Talking to Concord Music's Tom Biery about the just-deceased Nat Hentoff, I said Hentoff seemed to have written liner notes on about half my jazz collection. When I went back to look at them, I also noticed that the essential yet modest Hentoff used up much of his wordage in quoting others -- as if he couldn't have said it better himself. He could.
Dexter Gordon, "Our Man in Paris"
". . . the soaring assurance, the delight in improvising, the unflagging resourcefulness and the bursting ardor of his attack."
Archie Shepp, "Fire Music"
". . . reaching into all there can be of life, plunging through the brittle evasions of the non-livers -- those who just exist."
Pharoah Sanders, "Tauhid"
"The opponents of what's happening now seem to be charging that too much emotion is erupting in this music . . . But too much emotion for whom?"
Ornette Coleman, "Something Else"
"Far from being esoteric or abstract, Ornette's story is as basically rawly emotional as anyone's in jazz."
Albert Ayler, "Live at the Village Vanguard"
"Since Ayler is wholly committed to his revelation of truth in music, he has had no choice but to wait for listeners to perceive the aural implications of the-times-they-are-a-changin'."
Andrew Hill, "Point of Departure"
"The unyielding motivation in Hill's music is his desire to keep finding out who he is and to make his music out of that deepening knowledge."
Charles Mingus, "Chazz"
" . . . the most compelling and confusing and unpredictable and open and closed and wholly uncategorizable man I've ever known in the music."
Cecil Taylor & Buell Neidlinger, "New York City R&B" (produced by Hentoff)
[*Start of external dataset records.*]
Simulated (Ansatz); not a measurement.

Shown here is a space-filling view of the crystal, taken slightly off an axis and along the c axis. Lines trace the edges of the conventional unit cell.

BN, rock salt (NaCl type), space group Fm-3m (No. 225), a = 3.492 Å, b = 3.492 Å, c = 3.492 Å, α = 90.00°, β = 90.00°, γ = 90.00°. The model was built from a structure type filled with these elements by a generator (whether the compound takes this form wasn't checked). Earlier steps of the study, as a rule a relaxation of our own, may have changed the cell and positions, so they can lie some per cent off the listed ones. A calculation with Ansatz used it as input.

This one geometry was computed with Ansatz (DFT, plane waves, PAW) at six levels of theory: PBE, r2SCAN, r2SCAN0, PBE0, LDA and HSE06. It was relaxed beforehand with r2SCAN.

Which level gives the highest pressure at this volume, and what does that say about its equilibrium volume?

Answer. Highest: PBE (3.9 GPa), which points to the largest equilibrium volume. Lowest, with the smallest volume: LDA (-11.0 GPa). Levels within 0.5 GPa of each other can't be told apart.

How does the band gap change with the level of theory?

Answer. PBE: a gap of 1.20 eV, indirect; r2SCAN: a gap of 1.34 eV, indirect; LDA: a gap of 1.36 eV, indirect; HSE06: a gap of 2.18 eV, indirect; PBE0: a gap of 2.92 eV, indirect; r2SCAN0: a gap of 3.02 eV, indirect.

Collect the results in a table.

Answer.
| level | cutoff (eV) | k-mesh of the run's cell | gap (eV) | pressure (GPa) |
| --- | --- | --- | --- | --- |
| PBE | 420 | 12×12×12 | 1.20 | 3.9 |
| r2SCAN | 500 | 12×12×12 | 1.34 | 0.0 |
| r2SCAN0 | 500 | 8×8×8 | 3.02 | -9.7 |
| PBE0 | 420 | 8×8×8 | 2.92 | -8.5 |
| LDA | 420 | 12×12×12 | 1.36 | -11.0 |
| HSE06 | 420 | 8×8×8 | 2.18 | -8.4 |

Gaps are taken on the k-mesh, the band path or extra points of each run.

"I am in no way attracted to the mystic, but I remember very well that the sense -- the weight -- of this music stayed in the room long after Cecil and his associates had left."
Introduction to Hentoff's book "Jazz Is"
"As a boy . . . I was in awe of jazz musicians because of their power, because of the mystery of their sinuous but overwhelming power. Nothing else in my experience was so exhilarating."